The updated route reduced to:

@posts_bp.route('/create', methods=['POST'])
@jwt_required()
def create_post():
    user_id = get_jwt_identity()
    data = request.get_json()

    post = Post(user_id=user_id, content=data['content'])
    db.session.add(post)
    db.session.commit()  # Connection released immediately after commit

    # Fire and forget — Celery handles the rest
    fanout_push_notifications.delay(post.id, user_id, data['content'])

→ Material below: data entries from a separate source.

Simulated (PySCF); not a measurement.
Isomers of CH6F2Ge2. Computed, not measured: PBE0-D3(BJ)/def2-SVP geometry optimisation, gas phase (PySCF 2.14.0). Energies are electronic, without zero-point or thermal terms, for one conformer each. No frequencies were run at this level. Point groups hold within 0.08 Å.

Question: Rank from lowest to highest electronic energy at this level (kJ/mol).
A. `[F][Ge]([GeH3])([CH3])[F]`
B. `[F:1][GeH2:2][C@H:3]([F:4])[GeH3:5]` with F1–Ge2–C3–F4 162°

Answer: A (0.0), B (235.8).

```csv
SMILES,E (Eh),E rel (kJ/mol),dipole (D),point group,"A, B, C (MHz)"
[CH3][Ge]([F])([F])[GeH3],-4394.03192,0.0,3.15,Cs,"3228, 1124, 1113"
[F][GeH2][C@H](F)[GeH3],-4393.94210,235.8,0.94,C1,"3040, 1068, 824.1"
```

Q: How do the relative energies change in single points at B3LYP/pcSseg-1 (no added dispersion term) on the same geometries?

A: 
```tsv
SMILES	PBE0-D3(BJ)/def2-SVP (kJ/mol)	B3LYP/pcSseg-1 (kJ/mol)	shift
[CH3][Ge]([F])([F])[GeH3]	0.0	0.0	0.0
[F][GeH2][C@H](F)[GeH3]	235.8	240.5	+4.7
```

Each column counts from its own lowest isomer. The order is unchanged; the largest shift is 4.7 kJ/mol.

    return jsonify({"status": "ok", "post_id": post.id}), 201

We also added a safeguard at the database level — a materialized view caching follower counts, updated every 5 minutes. For users with more than 10,000 followers we throttle fanout frequency to at most once every 60 seconds per author using a Redis lock. This prevents a coordinated burst (multiple power users posting simultaneously) from overwhelming the Celery queue.

Results After Deploy

The @techinfluencer test account posted again 2 days after the fix. The post creation API responded in 13ms. Celery processed all 45,312 notifications across 91 FCM batch requests in 4.1 seconds in the background. Zero impact on API availability.

Lessons Learned

• Fanout is not a request-time operation. Any work that scales with follower count, subscriber count, or list size belongs in an async task queue — not in the HTTP request lifecycle. The API response time should be O(1), not O(followers).
• Database connections are the bottleneck, not CPU. A pool of 20 connections sounds generous until one request monopolizes all 20 for 312 seconds. Design connection hold time to be as short as possible — commit early, release early.
• Test with power-user data, not average data. Our local test seed had users with at most 50 followers. The production failure pattern only emerged at 45,000. Load tests should include outlier accounts that represent the extreme tail of your distribution.
• Distributed traces catch what aggregate metrics miss. CPU, memory, and request rate all looked manageable. Only the per-request trace showed the 45,000 child spans hiding inside a single slow request. Tracing is non-optional for mobile backends.
• Use vendor batch APIs. FCM supports up to 500 messages per batch request. Sending 45,000 individual HTTP calls when a batch API exists is a design smell — and a production risk.

— Darshan Turakhia